After pulling the heads and cylinders for re-working ( valves, springs, guides, seats) the parts will be delivered in a day or so. It's a 1988 R100 RS with 99,000 miles.

Got a new set of rings and it was suggested to me that I rough up the cylinder bores with a ball hone before installing the new rings on the pistons. There is information on Snowbum's page regarding Nikasil cylinder honing. It seemed that Snowbum advocates using Scotchbrite pad with soapy water. Is that what he suggests. He seems to NOT advocate for using a ball hone. However, Snowbum does give space to Tom Cutter's remark that cylinders SHOULD be honed.

Yes or no, hone at 99,000 miles on the original cylinders before installing new rings?
If not, any suggested alternatives?

BTW, I was fortunate to be able to move back to Colorado a few months ago. I mention this as I cannot find either the Clymer or the Haynes manuals. With these, I may have answered certain basic questions.

Thanks,
Rick
 
Tough call...Tom Cutter of course does many engines a year. I'd be afraid of getting too aggressive with a hone and taking the plated surface off of the walls. Snowbum's way is probably less aggressive and should work fine. If it doesn't, then you have the opportunity to come back and use the ball hone. Honing does take a special material hone.

I have notes from Ted Porter who agrees with both Snowbum and Tom. Ted says to first thoroughly clean with hot soapy water. Then use the aluminum oxide 240 grit hone. The purpose of the hone is to deglaze, not to cut the grooves.
 
It would seem that Snowbum's approach - Scothbrite + hot soapy H2O is a far gentler approach that using a 240 grit ball hone.

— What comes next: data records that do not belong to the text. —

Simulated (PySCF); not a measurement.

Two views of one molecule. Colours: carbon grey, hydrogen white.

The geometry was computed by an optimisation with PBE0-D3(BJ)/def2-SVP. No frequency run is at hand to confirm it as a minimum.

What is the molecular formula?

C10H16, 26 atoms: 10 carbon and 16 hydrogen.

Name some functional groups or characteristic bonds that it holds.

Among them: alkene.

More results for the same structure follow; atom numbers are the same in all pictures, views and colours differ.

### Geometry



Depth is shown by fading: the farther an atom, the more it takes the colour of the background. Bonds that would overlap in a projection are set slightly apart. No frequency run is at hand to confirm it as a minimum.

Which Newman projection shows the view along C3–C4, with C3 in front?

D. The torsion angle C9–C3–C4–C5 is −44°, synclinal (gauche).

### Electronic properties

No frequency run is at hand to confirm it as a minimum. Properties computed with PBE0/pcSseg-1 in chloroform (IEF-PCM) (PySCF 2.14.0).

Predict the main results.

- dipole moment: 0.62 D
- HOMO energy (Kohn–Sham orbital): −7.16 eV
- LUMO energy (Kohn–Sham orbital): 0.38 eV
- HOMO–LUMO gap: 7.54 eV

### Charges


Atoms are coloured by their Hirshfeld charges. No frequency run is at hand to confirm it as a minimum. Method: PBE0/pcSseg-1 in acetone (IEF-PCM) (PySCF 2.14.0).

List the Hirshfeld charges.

Because the approaches are so different, the end result must be different, as well. One uses a stronger abrasive while the other - Scotchbrite, seems gentler. Can anyone comment to the type of Scotchbrite Snowbum mentions? I assume he's using something harsher that a household kitchen sponge, correct? Or is he suggesting using the green one?
 
He says "3M green industrial pads"...I googled that and got the usual stuff. In my notes from the Airmail email list he mentions to use the no-carbide 3M pads. My notes says that he's listed various pads on the website, but I can't find anything other than the above. I dug a bit deeper where Snowbum wanted to know what was the grit in the pads. 3M engineers said the green pads have aluminum oxide particles...no silicon carbide. The white pads have to particles at all and it's just the plastic for scrubbing.
 
In the belief that more prudent is better I will try 3M green pads with soapy H2O to see what that does. If the rings don’t seat, I can take more aggressive measures. I’ll put it all together on the Fourth and report back.
 
I've rebuilt many Porsche 911 engines with nickasil cylinders. As long as the plating was not damaged I'd clean them up with 600 wet and dry and solvent. The pistons were generally reusable. I'd replace the rings with just a touch of oil and it would be good for another 100,000. The plating can get alittle thin right at the top of the cylinder where the rings change direction.